There are lots of different ways of developing dispassion. The tools are there not for you to say, “Oh yes, this is the way things are: inconstant, stress, not-self. What’s next?” That’s not the point. The point is trying to get the mind still enough so that it can really see what’s going on and then figure out a way of developing dispassion for the causes of suffering. And to see what’s going on, you’ve got to see connections between cause and effect—and this is where the ingenuity, the improvisation comes in. You try this and watch what happens. Then you try that and watch what happens.

Years back when I was reading Kurt Vonnegut, I came across a passage where he says, “Scientists are like little kids, they like to play around. And actually they’ve been lucky, as they grow up they can find someone to pay them to play around.” But that’s how we develop knowledge: playing around.

And it’s the same with the breath. Play with the breath, experiment: deeper breathing, shorter breathing, more shallow breathing, longer breathing. Think of the breath coming in and out through all your pores. Think of it coming in and out specific parts of the body that tend to be starved of breath energy. Notice how different ways of breathing affect the state of your mind, how they affect your general health.

The basic principles are there in the books but the lessons you learn are lessons you’re going to have to learn on your own. The Buddha’s simply teaching you how to explore, to give you some general criteria for knowing when you’ve come across something really good. So it’s not a matter of blindly following instructions. You follow the instructions and if something doesn’t work, you adjust things here, adjust things there, see how much adjusting falls within the principles and how much adjusting takes you beyond them. And it’s in your willingness to explore that you can learn.

I had a student once who insisted that he wanted to be told just what to do. Perhaps he’d read too many stories of the young student who goes to see the old master and the old master says, “Ah, yes, you need to focus on this.” That’s all the student has to do, just focus on that and, bonk, guaranteed awakening. But if meditation did have foolproof methods like that, we’d still be fools, even after awakening. We’d never learn to take responsibility for ourselves and never learn how to think outside the box.

Remember, the Buddha himself wasn’t thinking inside the box as he explored the way to awakening. He exhausted all the possibilities that everybody taught at that time, and then he had to try other things. Finally, it was when he was willing to think outside the box that he found the way. He realized that maybe the state of concentration he’d fallen into as a child—rapture and pleasure born of seclusion, accompanied by directed thought and evaluation—might be the path. So he tried it. But remember, there was still a question mark there, built into the word, “might.” Could this be the path? And even though there was that conviction that it could be the path, he had to test it.

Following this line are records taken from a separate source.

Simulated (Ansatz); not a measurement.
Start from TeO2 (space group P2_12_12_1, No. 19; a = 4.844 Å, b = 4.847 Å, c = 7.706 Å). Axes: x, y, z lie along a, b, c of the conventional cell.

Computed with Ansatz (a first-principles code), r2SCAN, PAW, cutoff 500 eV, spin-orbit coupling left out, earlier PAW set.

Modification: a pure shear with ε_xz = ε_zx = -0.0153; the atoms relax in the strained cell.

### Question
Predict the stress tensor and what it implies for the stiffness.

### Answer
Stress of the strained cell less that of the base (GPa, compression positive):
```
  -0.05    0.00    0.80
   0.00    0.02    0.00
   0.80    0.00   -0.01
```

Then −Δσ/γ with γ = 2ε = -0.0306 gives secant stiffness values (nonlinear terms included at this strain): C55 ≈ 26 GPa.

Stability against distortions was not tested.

Then, when you’ve developed that testing mind, you’ll know when something passes the test or doesn’t pass the test. Those methods that tell you okay, do this, and don’t think, and just follow the method: When you get a result, you have to take it to the teacher, and then the teacher will tell you Yes or No. But you’re not being responsible. You’re not held responsible.

The techniques you want are those that give you some specific instructions so that you know you’re not totally lost, but they’ll also give you enough room to be responsible and encourage you to test things. When the results come, you’ll have the ability to judge are these really good, or not.

That’s why the quality of ingenuity—improvisation, using your imagination—is absolutely central to the path.